As has been widely speculated, The Reserve Bank of Australia isn’t showing any sign of raising interest rates at this time, with the cash rate remaining at 4.75% after their meeting on Tuesday.
According to an estimate in Bloomberg Business week, Australia’s economy is likely to have accelerated by 0.6% in the last quarter – a figure supported by a survey conducted by 15 economists and released by The Australian Bureau of Statistics.
In a recent market update Rolf Schaefer; director of Metropole Financewww.metropolefinance.com.au and winner of the Your Investment Property Magazine Mortgage Broker of the year award said the following:
The main contributors to this growth are expected to come from increased engineering construction and investment, ahead of a renewed mining boom. “With the mining investment story, it’s really the forward pipeline of work again. It’s just massive, it’s going to be a feature for some time yet.” says Westpac senior economist, Mathew Hassan.
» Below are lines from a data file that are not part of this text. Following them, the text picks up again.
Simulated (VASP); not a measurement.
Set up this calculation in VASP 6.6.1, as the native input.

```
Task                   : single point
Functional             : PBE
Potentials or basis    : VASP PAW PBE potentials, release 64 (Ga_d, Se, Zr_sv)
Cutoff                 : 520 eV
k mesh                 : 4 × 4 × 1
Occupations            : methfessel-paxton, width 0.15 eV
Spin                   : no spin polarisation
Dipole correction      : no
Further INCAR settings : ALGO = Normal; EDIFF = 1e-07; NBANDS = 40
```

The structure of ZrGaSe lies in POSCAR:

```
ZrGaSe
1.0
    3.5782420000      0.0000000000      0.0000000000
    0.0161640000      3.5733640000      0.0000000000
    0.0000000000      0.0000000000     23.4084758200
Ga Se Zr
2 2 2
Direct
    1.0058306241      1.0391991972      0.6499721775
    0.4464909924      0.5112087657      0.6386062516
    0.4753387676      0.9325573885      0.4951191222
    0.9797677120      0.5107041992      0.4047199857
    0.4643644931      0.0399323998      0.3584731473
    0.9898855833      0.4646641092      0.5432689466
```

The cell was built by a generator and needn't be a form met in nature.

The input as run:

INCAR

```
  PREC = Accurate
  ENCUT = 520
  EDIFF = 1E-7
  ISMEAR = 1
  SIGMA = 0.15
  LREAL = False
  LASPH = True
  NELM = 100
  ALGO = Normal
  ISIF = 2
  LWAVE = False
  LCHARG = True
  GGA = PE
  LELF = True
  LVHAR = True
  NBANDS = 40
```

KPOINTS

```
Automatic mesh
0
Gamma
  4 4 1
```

A strong economic outlook is no doubt the reason the RBA is showing restraint, despite Australia’s recent floods and cyclones. This is in contrast to what’s happening elsewhere in the world, where central bankers are trying to control inflation with higher interest rates, or by tightening monetary policies.
Naturally, this is encouraging news for Australian home buyers – Harvey Dale, chief economist of the Housing Industry Association, has stated that economists expect the RBA to keep interest rates on hold until May. “If you have at least a reasonable period of time when rates are on hold, and you have greater competition, then that could provide a boost in confidence and activity for new home building.”
Certainly, the auction market is showing signs of growing in strength this year, although it’s perhaps too early to draw any firm conclusions just yet.
Meanwhile, the major banks appear to be entering a massive marketing war in a bid to attract new customers. Very competitive strategies from some of the major lenders are likely to provoke a similar response from other banks and other mortgage providers.
So, there’s sure to be some good options available for home buyers in 2011.In fact, it’s never been more important to really do your homework before you make any decisions – you might be pleasantly surprised by what finance alternatives you can choose from.